Shaping Belsize and the BRA campaigns

Posted on 19/8/2021

Through fifty years, we have commented on numerous developments, participated in campaigns and sought to improve or at least maintain the essential character of the area.

In late 2003, as part of its Network Reinvention Programme, the Post Office announced its plan to close the Belsize Village post office. At this stage, there were four post offices in the area. As well as the Village, there were offices in Haverstock Hill, Hampstead Heath and England’s Lane. Haverstock Hill’s post office closed a few months into 2004 with England’s Lane and Hampstead Heath closing in 2008.

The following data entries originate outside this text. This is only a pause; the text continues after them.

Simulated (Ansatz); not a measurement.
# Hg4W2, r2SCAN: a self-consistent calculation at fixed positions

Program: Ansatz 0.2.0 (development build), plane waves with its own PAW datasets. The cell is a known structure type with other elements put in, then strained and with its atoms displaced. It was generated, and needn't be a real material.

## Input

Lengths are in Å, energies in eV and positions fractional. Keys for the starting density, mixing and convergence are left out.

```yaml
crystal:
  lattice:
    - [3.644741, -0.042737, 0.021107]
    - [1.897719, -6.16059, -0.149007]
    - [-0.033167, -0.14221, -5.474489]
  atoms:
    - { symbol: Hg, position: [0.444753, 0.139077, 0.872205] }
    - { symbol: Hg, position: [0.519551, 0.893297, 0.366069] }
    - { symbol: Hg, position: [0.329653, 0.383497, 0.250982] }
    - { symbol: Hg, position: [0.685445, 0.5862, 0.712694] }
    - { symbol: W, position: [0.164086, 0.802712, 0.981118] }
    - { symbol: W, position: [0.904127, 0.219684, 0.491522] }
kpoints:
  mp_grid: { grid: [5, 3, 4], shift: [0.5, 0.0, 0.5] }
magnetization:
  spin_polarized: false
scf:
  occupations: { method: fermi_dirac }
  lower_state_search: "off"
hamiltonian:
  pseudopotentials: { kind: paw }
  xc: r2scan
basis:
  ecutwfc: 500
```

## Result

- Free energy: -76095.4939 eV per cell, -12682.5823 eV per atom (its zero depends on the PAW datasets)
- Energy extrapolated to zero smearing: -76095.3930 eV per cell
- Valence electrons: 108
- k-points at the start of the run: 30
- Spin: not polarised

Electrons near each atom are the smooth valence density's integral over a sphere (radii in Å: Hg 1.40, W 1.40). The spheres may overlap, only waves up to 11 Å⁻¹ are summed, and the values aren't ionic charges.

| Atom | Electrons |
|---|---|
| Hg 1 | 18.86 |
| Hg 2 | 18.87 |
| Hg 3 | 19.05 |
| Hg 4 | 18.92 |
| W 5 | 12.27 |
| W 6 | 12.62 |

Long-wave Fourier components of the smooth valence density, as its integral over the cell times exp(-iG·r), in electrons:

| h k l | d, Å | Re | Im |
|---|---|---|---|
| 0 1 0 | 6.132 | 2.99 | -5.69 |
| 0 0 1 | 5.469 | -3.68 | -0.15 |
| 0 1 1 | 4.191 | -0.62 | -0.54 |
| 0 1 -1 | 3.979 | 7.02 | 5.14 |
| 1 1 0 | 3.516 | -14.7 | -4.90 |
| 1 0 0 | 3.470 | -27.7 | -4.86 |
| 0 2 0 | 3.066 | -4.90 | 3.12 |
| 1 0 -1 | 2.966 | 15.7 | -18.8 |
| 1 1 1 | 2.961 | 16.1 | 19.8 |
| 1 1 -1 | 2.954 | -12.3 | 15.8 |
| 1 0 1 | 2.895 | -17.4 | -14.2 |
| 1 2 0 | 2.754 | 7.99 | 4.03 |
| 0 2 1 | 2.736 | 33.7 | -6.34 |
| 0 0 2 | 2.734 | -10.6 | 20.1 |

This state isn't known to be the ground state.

Residents march from Belsize Village to Haverstock Hill on a chilly day

There was considerable opposition, with the Belsize Residents Association making its case to the Council and to the Post Office as it consulted about closures. The BRA Chair, Handley Stevens, is captured in the newspapers with the then MP Glenda Jackson relating concerns. There was a BRA and Belsize Conservation Area Advisory Committee march on 19 February 2005, in which 150 people walked from the Village to the Haverstock Hill post office. It was a “bitterly cold day”, but over the two hours, nearly 500 signatures were added to a petition. It did work: the Belsize Village post office was maintained until 2006, responding to the strength of residents’ feelings and gaining three extra years.

In the archived material, already in 2005, the Association had begun to propose putting a post office in Haverstock Hill Budgens. A Post Office Consultation Manager introduces BRA to a Post Office Network Change Manager who thought the idea was worth investigating. Things go quiet until October 2010, when the BRA Newsletter celebrates the opening of a post office counter in Thornton’s Budgens with a poem.

As BRA members marched to save post offices, they had reason to celebrate a different successful campaign. Since the mid-1980s, estate agent boards had been banned in neighbouring conservations areas: Hampstead Village, South Hill Park and Swiss Cottage. It was only through a long, 20 year campaign that the BRA received approval in 2005 for the ban to extend to the Belsize Conservation Area, alongside Fitzjohns/Netherhall and Reddington/Frognal CAs.

There had been some hope that this change would occur earlier. In 1994, a vote at Camden Council went against the ban only through the chair’s casting vote. There were also some legal successes to control estate agents that were breaching the regulations for boards. In 2000, the complaints made by the Association about agents who put up bogus for sale/rent boards, as a form of advertising, led to successful prosecutions that achieved media coverage.

As the ban came into force, in March, the Association was also on the frontline to enforce the changes. The BRA conducted a door-to-door survey recording all visible estate agent boards. Boards that were in place before the ban could remain there until the property was sold and the audit provided a means to identify new boards. The survey indicates where we might have been today: records show that 12 estate agent boards adorned Belsize Square and 16 in Fellows Road. The steps taken in the conversation areas have now led to a Camden-wide ban on boards.

The Association’s archives are full of examples where, over 50 years, the BRA and BelSoc have been active in shaping Belsize.The routine work of comments made on planning applications, complaints about breaches and responses to consultations stretches across five lever arch files making an impact in enhancing and maintaining the Belsize area.